Historical evidence cited
To support the claims, the resolution cites contemporary U.S. consular dispatches from Dacca (now Dhaka). In late March 1971, then–Consul General Archer Blood described the violence in terms that he and his colleagues called selective genocide, arguing that non-Bengali elements, with military backing, were attacking Bengali neighbourhoods.
Another internal communication from early April — widely referenced as the Blood Telegram — criticised U.S. government inaction, saying consular staff had formally protested Washington’s refusal to even condemn the killings. The message reflected a split between official policy and the observations of on-the-ground diplomats.
| Date | Event |
|---|---|
| March 25, 1971 | Crackdown escalates; Sheikh Mujibur Rahman detained by Pakistani authorities following election victory. |
| March 28, 1971 | U.S. Consul General Archer Blood wires reports describing targeted killings and communal attacks. |
| April 6, 1971 | Consular protest—later known as the Blood Telegram—criticises U.S. silence on the violence in East Pakistan. |
| December 1971 | Conflict ends after India’s intervention; Pakistani forces surrender and Bangladesh is established. |
Why this matters now
The resolution arrives decades after the events it addresses, but recognition carries contemporary weight. Formal U.S. congressional acknowledgment can shape public memory, affect relations with governments implicated in historical violence, and influence how diasporas and victims’ families pursue accountability or reparative measures.
For lawmakers, the choice to condemn past atrocities is both symbolic and political: it confirms an official stance on historical human-rights abuse while potentially prompting hearings, briefings or diplomatic responses. For communities descended from victims, such measures can be a form of recognition long sought by survivors and their descendants.
At the same time, passage is not automatic. The resolution has been referred to the House Foreign Affairs Committee, where it may be debated, amended or stalled. Even if approved by the House, congressional recognition would not itself create criminal liability but would add pressure for further investigation or international discussion.
Possible outcomes and reactions
- Committee hearings could bring fresh testimony from historians, survivors and former diplomats.
- Passage in the House might prompt statements from the State Department, Pakistan’s government, and representatives of the Bangladeshi and South Asian diaspora.

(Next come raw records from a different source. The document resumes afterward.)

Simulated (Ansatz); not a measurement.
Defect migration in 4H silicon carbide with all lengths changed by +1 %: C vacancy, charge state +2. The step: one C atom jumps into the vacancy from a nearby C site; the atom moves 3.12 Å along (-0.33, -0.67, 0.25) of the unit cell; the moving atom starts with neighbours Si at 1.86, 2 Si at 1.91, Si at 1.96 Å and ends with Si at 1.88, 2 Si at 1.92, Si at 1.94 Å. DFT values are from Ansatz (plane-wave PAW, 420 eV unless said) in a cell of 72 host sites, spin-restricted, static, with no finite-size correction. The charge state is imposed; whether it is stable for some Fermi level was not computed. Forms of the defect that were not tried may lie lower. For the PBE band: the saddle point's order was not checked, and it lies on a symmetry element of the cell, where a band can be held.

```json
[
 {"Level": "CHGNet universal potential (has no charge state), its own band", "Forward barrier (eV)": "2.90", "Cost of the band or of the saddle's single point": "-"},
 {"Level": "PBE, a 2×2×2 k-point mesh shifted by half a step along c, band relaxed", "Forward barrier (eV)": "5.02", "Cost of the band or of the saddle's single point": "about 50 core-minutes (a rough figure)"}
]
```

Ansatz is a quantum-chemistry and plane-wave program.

- Legal consequences are unlikely from a congressional resolution alone, but it could bolster calls for formal investigations or international inquiries.
Whatever the legislative outcome, the resolution has reopened debate in Washington about how the United States remembers and responds to mass atrocities abroad — and whether past diplomatic choices should be reevaluated in light of contemporary human-rights standards.